On the occasion of Valentine’s day last week, our entire workplace was caught in a discussion about a remark made by a colleague who said that financial planning is the most romantic thing for a couple to do together.
The discussion turned serious when another colleague narrated the example of a couple who wanted to create a financial plan, and in the process of creating one, got into an heated argument that threatened to show no signs of ending anytime soon. This discussion reminded me of another incident, where a couple started the process of collecting data and after 4 hours started blaming each other for increasing credit card bills. The worst thing that happened here was that they refused to agree on goals after this argument.

These two incidents led us to think, is financial planning actually romantic? And does it harm a couple more than help them?

I have seen that financial planning compels couples to tackle issues that may be present but are never spoken about. A couple may not ever discuss issues like “How do you plan to take care of your ageing parents?” or “What do you want to do after your retirement?” The financial planning process helps them to:

1. Become self-aware about their individual expectations

2. Understand their partner’s expectations

3. Arrive at a common conclusion/ decision on how they jointly envision their life ahead.
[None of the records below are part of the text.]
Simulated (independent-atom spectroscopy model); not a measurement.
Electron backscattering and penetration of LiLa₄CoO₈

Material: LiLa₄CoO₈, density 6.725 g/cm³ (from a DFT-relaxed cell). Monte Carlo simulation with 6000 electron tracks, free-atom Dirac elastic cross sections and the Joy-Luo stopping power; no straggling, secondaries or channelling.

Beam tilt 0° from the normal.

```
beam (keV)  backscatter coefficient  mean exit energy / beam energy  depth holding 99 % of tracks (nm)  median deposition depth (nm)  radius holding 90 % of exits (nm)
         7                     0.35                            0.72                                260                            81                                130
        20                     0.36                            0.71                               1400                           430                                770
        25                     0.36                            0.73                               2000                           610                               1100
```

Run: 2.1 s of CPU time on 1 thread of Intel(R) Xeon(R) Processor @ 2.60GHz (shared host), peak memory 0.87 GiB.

I once met a couple who were totally unaware about each other’s financial decisions or how those decisions were impacting them. There were a lot of shocks and surprises. “Oh, groceries are so expensive?” “You give the child pocket money?” “My laziness in not packing your lunch is costing so much?” They seemed to be rediscovering their partner all over again. It also appeared that they started respecting and appreciating each other much better after the exercise.

Some people might perceive that the absence of arguments and disagreements is the indication of a strong and healthy marriage. However, the absence may also be due to the fact that the couple never actually discuss the problems at hand. Disagreements on how money is managed go a long way in the way couples deal with each other and in some cases even value each other.

When two people are together in a union like marriage, it is important that they align their dreams and goals. Often couple do not do this prior to marriage. Hence, it becomes all the more important that they do it at least now that they are married.

It is always advisable for young couples to start financial planning before they get married. When two people plan to live together for a long time, it’s important that each of them understands their spouse’s perception about money.

Getting in touch with one’s deepest concerns, sharing it openly with the spouse, dreaming of a happy and secure future, looking forward to growing old together in each other’s arms – sounds so romantic.

Financial planning is one of the best things anybody could do. If you didn’t do it this Valentine’s Day, then do it now. After all the season of love doesn’t have to be restricted to one day,right?